Run deep-floyd/IF on RX 7900 XTX (out of maintenance)

Prerequisites

Install AMDGPU driver with ROCm

Option 1 (recommended): Install `torch` from official index into your `venv`

pip3 install --pre torch torchvision torchaudio --index-url https://download.pytorch.org/whl/nightly/rocm5.5

Option 2: Download the following prebuilt wheels and install into your `venv`

If somehow the above links become outdated, you can always find latest links here:

https://github.com/evshiron/rocm_lab/releases

Example

The following script is modified from https://github.com/deep-floyd/IF/blob/develop/README.md:

load local models instead of fetching from Hugging Face
resize stage 2 image from 256x256 to 240x240 to avoid HIP out of memory

from diffusers import DiffusionPipeline
from diffusers.utils import pt_to_pil
import torch

# stage 1
stage_1 = DiffusionPipeline.from_pretrained("./IF-I-XL-v1.0", variant="fp16", torch_dtype=torch.float16)
stage_1.enable_model_cpu_offload()

# stage 2
stage_2 = DiffusionPipeline.from_pretrained(
    "./IF-II-L-v1.0", text_encoder=None, variant="fp16", torch_dtype=torch.float16
)
stage_2.enable_model_cpu_offload()

# stage 3
#safety_modules = {"feature_extractor": stage_1.feature_extractor, "safety_checker": stage_1.safety_checker, "watermarker": stage_1.watermarker}
safety_modules = {}
stage_3 = DiffusionPipeline.from_pretrained("./stable-diffusion-x4-upscaler", **safety_modules, torch_dtype=torch.float16)
stage_3.enable_model_cpu_offload()

prompt = 'a photo of a doge holding an AMD graphics card saying "wow such rocm"'

# text embeds
prompt_embeds, negative_embeds = stage_1.encode_prompt(prompt)

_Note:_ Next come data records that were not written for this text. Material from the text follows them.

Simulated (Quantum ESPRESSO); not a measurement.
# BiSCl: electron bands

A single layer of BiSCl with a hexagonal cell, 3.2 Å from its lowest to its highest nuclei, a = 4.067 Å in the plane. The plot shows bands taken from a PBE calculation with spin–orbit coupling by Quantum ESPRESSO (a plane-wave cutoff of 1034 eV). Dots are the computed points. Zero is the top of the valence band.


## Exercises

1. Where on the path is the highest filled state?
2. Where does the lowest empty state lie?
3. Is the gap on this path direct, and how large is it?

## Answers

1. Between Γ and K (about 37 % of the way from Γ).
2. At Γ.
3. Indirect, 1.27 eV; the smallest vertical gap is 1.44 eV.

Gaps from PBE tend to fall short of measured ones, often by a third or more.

generator = torch.manual_seed(0)

# stage 1
image = stage_1(prompt_embeds=prompt_embeds, negative_prompt_embeds=negative_embeds, generator=generator, output_type="pt").images
pt_to_pil(image)[0].save("./if_stage_I.png")

# stage 2
image = stage_2(
    image=image, prompt_embeds=prompt_embeds, negative_prompt_embeds=negative_embeds, generator=generator, output_type="pt"
).images
pt_to_pil(image)[0].save("./if_stage_II.png")

pil_image = pt_to_pil(image)[0].resize((240, 240))

# stage 3
image = stage_3(prompt=prompt, image=pil_image, generator=generator, noise_level=100).images
image[0].save("./if_stage_III.png")

Performance

Stage 1: 100/100 [02:01<00:00, 1.21s/it]
Stage 2: 50/50 [00:31<00:00, 1.57it/s]
Stage 3: 75/75 [00:09<00:00, 7.71it/s]

Showcases

images/showcase/if_stage_I.png

images/showcase/if_stage_II.png

images/showcase/if_stage_III.png

Conclusion

After installing our pre-built PyTorch, we were able to successfully run the three-step example script of deep-floyd/IF on RX 7900 XTX.

However, we also found that there is still some gap in the memory management of ROCm devices compared to CUDA devices that can use xFormers, which requires some compromise on image size.

Hopefully, deep-floyd/IF will be integrated into existing Stable Diffusion solutions and employ technologies like attention optimization and tiled VAE, which should further unleash its power.